The final occasion referred to by Mr. McCormack in his second Affidavit allegedly took place on the 8th April, 2005, at a meeting in Sligo when there was a discussion as to the plaintiff’s financial difficulties and the applicable pricing structure. The incidents of alleged incitement to engage in illegal price fixing are relied on by the plaintiff to contend that the defendant had no commitment to adhere to a review of rebates as provided for in the agreement. As I have observed, it is difficult to see how matters that occurred prior to the currency of the present agreement can have a bearing on whether or not the defendant intended to comply with the terms of the agreement. What is alleged to have occurred subsequently at the meeting in 2005 could have a bearing on the issue as to whether or not the defendant intended to comply with the terms of the agreement. That is a matter which is well within the capacity of an arbitrator to determine.

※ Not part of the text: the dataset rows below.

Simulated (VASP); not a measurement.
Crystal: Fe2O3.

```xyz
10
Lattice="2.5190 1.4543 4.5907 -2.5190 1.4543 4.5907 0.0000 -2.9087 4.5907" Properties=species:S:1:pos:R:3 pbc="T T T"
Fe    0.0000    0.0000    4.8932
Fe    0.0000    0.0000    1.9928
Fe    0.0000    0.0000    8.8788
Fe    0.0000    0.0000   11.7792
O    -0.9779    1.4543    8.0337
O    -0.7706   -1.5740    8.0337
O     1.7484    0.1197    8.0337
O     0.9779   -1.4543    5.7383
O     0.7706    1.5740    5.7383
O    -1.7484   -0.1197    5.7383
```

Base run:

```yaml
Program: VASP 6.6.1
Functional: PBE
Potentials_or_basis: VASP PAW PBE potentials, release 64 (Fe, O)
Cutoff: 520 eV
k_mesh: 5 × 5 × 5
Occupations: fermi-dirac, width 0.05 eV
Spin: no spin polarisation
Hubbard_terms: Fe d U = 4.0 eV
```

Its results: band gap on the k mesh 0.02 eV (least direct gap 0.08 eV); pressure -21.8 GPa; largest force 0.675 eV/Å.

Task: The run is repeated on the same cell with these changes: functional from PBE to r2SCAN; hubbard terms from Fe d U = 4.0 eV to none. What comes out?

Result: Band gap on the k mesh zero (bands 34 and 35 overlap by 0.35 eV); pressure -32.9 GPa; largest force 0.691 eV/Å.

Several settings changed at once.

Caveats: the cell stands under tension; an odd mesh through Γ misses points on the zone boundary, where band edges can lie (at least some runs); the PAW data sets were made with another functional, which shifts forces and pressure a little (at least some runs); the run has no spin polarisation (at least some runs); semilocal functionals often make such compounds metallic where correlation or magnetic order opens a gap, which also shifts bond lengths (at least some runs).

I am not satisfied that the issues in this case are of such magnitude or complexity that they cannot properly be dealt with by arbitration. The allegation of incitement to engage in price fixing made in this case by Mr. McCormack does not seem to me to be such as to create a special public interest arising from the allegation such that it is inappropriate from the public point of view that the matter should be dealt with by way of arbitration rather than in open court. Indeed, I have to say that the issue of incitement to engage in price fixing as raised by Mr. McCormack seems to me to be peripheral to the real dispute at issue between the parties.
For the reasons set out above I am granting the order sought by the defendant herein.